An effort to address severe shoreline erosion in St. Petersburg’s Passing Park is close to wrapping up, with the final pieces of a living shoreline set to be installed on Earth Day, April 22.


What You Need To Know

  • Oyster reef balls are meant to attract oysters and create a thriving new ecosystem

  • According to the City of St. Petersburg, the cost of the project is $116,547, with most of it covered through grant funding from Tampa Bay Watch

  • Final pieces of the living shoreline set to be installed on April 22, Earth Day

  • More Pinellas County headlines

A big part of the project are oyster reef balls, which are meant to attract oysters and create a thriving new ecosystem.

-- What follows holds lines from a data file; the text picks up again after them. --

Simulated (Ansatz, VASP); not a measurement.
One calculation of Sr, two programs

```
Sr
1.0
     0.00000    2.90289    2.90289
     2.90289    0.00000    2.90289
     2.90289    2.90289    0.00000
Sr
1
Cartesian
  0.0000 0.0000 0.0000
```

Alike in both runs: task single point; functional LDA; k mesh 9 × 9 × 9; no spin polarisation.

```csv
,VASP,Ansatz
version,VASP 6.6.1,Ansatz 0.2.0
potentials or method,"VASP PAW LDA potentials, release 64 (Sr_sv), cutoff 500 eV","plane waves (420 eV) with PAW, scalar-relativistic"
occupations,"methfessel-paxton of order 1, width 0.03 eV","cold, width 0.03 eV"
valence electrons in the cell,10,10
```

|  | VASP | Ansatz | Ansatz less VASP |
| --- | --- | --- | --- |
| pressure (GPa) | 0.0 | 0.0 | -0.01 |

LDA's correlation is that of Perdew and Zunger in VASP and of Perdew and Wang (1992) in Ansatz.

Each oyster reef ball is made from marine-safe concrete and weighs about 200 pounds, shaped in a fiber glass mold by members and volunteers with the non-profit organization Tampa Bay Watch.

“It is a man-made object, but the hope is that it will blend into the backdrop of the natural shoreline we’ll help to create,” said Eric Plage, Oyster Reef Ball Project Coordinator. “And it won’t be as obvious that that was something created by us and rather than just naturally occurring.”

Volunteers with Tampa Bay Watch make the final 30 oyster reef balls set to be installed at Lassing Park on Earth Day. (Cait McVey/Spectrum Bay News 9)

Plage has been involved with Tampa Bay Watch since 2009, when he was a student at Eckerd College. He called it a dream job for a kid from snowy Colorado where he grew up, more than a thousand miles to the nearest ocean.

“I grew up watching the Discovery Channel a lot as a kid,” Plage said. “I loved every aspect of the ocean, the open sea, loved fishing, everything about it.”

Now, Plage manages the entire oyster reef ball program, taking a break from the work to explain what they’ll look like a couple of years after installation.

“Each one of those oysters is filtering about 1-2 gallons of water an hour once submerged, and the importance to us here in the bay for that is that as they're straining out things like Plankton to feed on, they’re also straining out your excess nutrients and things like that,” Plage said. “Those are the things that cause these red tide events.”

When the project at Lassing Park is completed, it will include 792 oyster reef balls, along with shell bags and salt marsh glass along 700 feet of shoreline.

According to the City of St. Petersburg, the cost of the project is $116,547, with most of it covered through grant funding from Tampa Bay Watch.

However, a city spokesperson tells Spectrum Bay News 9 that $24,960 was paid for through Penny for Pinellas funding, and another $28,200 through St. Pete Water Resources. The city says the water resources portion is tied to a 2016 consent order from the Florida Department of Environmental Protection, which was the result of the city’s waste water crisis of 2015 and 2016, during which about 200 million gallons of wastewater were dumped into Tampa Bay.

The consent order allows for in-kind funds to be set aside for environmental improvement projects, which can be spent in-lieu of some of the penalties leveled by the DEP.

Tampa Bay Watch has installed 18,000 oyster reef balls in the Tampa Bay Area since 2004.